Richmond architect wins national award for diversifying profession
Charles Taylor | 12/15/2022, 6 p.m.
AIA Virginia Board Chairman Robert L. Easter will have an unexpected honor to reflect on when he ends his term this week.
The American Institute of Architects presented Mr. Easter its 2023 Whitney M. Young Jr. Award earlier this month. The award recognizes architects and organizations, in part, for their “social responsibility,” according to AIA.
Past recipients include the National Organization of Minority Architects in 2007 and Habitat for Humanity in 1988. Mr. Easter founded the Richmond firm Kelso & Easter Architects (now KEi Architects) in 1983.

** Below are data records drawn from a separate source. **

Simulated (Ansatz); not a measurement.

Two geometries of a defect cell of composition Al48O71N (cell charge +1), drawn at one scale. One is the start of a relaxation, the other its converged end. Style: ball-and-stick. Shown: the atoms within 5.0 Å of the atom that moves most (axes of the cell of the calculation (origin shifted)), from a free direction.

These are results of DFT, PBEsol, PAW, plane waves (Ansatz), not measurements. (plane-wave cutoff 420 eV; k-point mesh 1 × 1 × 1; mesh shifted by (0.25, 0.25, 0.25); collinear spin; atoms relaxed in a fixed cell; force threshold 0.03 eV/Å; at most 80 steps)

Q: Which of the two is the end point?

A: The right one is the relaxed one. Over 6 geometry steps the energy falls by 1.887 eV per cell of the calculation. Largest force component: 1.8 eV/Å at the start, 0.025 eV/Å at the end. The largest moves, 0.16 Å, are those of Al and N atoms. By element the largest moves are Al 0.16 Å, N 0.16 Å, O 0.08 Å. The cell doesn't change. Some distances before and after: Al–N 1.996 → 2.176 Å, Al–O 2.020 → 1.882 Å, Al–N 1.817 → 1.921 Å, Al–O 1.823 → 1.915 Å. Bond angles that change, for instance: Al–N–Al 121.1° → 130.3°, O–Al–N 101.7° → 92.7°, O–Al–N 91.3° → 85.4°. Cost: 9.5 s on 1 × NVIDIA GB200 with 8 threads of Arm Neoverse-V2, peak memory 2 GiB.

“It’s nice to have people appreciate your contributions. But I don’t do it for the recognition,” Mr. Easter said. “I do it to make a difference.”
It’s the way he was raised in Hampton, where he now chairs the architecture department at Hampton University.
“My parents taught their children to believe in giving back, to recognize the responsibility that comes with having the privileges and benefits that we enjoyed growing up,” Mr. Easter explained.
Mitchell Ramseur, a North Carolina architect who served on the panel evaluating Mr. Easter’s nomination, praised his “relentless pursuit and desire to give back to the youth and champion inclusiveness and universal access to architecture as a whole.” Another award juror, Ricardo Maga Rojas of Texas, said Mr. Easter’s work in academia “has been critical to increasing the pipeline for young black architects.”
Marcus Thomas is one success story. A former student of Mr. Easter’s at Hampton, he interned KEi Architects a decade ago, is now the firm’s managing principal, and is being groomed by Mr. Easter to succeed to succeed him someday, he said.
“My hope is that this shines some light on the program he has built at Hampton,” Mr. Thomas said, “and we continue to attract and retain the talent that the program deserves and continue to turn out top-tier talent that competes with the rest.”
Mr. Easter is a past president of the National Association of Minority Architects (NOMA), which seeks to foster “justice and equity in communities of color through outreach, community advocacy, professional development and design excellence.”
In 1992, he was elected to serve a two-year term as NOMA’s 15th president. During his tenure, he created the NOMA Council to recognize the extraordinary contributions its members have made to the profession. After forging an alliance with South Africa’s design community, Mr. Easter helped create a sister organization to NOMA there and traveled to Johannesburg to meet with its leadership, facilitate sessions with the South African Institute of Architects, and discuss terms for cooperative leadership, according to his AIA biography.
Additionally, Mr. Easter worked to advance critical research and documentation of African-American architects in the U.S. and partnered with AIA and other organizations to establish AIA’s first diversity conference.
The field of architecture “hasn’t always been welcoming” to Black people, he said, making it important for the profession to understand “what they miss by not honoring the abilities and capabilities” of African-American architects.
Mr. Easter’s efforts to diversify the profession date to his graduate student days at Virginia Tech. There, he was instrumental in advancing a minority lecture series that introduced an “overwhelmingly white design academy to the work of architects and planners of color,” AIA said.
And while serving in the U.S. Army Corps of Engineers as an instructor, he helped young officers with little experience in design, math or engineering to transition into the Corps.
Jason Pugh, the president of NOMA, said recognition of Mr. Easter is “long overdue, and we cannot thank Robert enough for his continued service, steadfast leadership and valued counsel over the years.”